Article by PBI-Canada
On January 6, the Peace Brigades International-Guatemala Project posted this 4-minute video (in Spanish) about the Creompaz case.
That day was the 5th anniversary of the arrest of fourteen former military on charges of forced disappearance and crimes against humanity. At least seven other people related to the Creompaz case remain fugitives from justice.
That army base, then known as Military Zone 21, was the site of extreme violence against men, women and children in the 1980s.
It was there that 84 mass graves containing 565 bodies were found.
The Caso Creompaz video notes that hundreds of victims have been identified as Indigenous Maya Poqomchi, Q’eqchi’, Achi, Ixil and K’iche peoples.
The military base is considered the largest clandestine cemetery in Latin America.
In Creompaz: Guatemala’s ‘Little School of the Americas’, Canadian journalist Dawn Paley writes: “Evidence uncovered by forensic anthropologists shows that people disappeared from various regions were later brought to the base at Coban by soldiers for interrogation and torture, followed by extrajudicial execution and secret burial.”
Indigenous people were targeted during the armed conflict that began in 1960 and formally ended in 1996.

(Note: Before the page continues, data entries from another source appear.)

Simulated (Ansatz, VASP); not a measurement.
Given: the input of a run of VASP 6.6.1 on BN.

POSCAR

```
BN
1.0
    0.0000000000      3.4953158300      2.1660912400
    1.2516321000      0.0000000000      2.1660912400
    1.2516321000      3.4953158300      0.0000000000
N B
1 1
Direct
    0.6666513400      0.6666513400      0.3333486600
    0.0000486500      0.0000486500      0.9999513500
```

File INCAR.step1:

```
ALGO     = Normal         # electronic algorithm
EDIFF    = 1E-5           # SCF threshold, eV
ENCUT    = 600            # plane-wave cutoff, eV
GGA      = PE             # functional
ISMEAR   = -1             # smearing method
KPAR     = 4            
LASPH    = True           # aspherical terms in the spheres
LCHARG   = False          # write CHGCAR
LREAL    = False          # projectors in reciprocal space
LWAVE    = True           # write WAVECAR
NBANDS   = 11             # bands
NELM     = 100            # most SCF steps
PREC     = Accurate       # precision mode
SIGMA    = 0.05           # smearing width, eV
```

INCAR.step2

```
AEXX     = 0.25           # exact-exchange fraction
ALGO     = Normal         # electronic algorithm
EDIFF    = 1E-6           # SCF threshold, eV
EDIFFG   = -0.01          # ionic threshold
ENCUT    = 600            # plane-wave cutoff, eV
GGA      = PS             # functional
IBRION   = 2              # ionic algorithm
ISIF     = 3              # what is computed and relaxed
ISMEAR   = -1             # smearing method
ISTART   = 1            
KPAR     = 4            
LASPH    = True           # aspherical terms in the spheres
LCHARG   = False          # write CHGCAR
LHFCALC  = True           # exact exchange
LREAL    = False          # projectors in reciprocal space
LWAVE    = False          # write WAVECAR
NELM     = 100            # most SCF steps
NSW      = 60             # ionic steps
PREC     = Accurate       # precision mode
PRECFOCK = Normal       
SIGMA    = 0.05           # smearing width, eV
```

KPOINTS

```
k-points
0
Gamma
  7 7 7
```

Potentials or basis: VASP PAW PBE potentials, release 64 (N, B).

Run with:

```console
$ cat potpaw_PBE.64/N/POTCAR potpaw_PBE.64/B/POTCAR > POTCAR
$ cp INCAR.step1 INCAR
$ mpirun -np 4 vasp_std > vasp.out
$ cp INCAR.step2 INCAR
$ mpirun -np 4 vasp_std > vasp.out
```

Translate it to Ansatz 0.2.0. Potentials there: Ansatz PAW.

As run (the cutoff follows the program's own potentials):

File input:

An estimated 200,000 Guatemalans were killed with 93 per cent of the executions of civilians carried out by government forces. Of the 42,275 individual cases of killing and disappearances documented by the Commission for Historical Clarification, 83 per cent of the victims of the armed conflict were Indigenous Maya.
Military Zone 21 is now the United Nations Creompaz (Regional Training Command for Peacekeeping Operations) training base for peacekeepers.
Paley has commented: “Regardless of the mass graves at the base, military and police training continues there, supported by countries like the US and Canada.” The support from Canada has included a CAD$250,000 grant in 2009 and the purchase of specialized equipment in 2014 for a training program at Creompaz.
PBI-Guatemala has accompanied the Human Rights Law Firm (BDH) at hearings of several of the officers indicted in the crimes against humanity committed at this base.
PBI-Guatemala also accompanies the Chicoyogüito Neighborhood Association (AVECHAV) which represents the 250 families displaced by the construction of the base on their lands. The survivors and relatives of the displaced families continue to ask that their lands be returned to them and that their dispossession by the military end.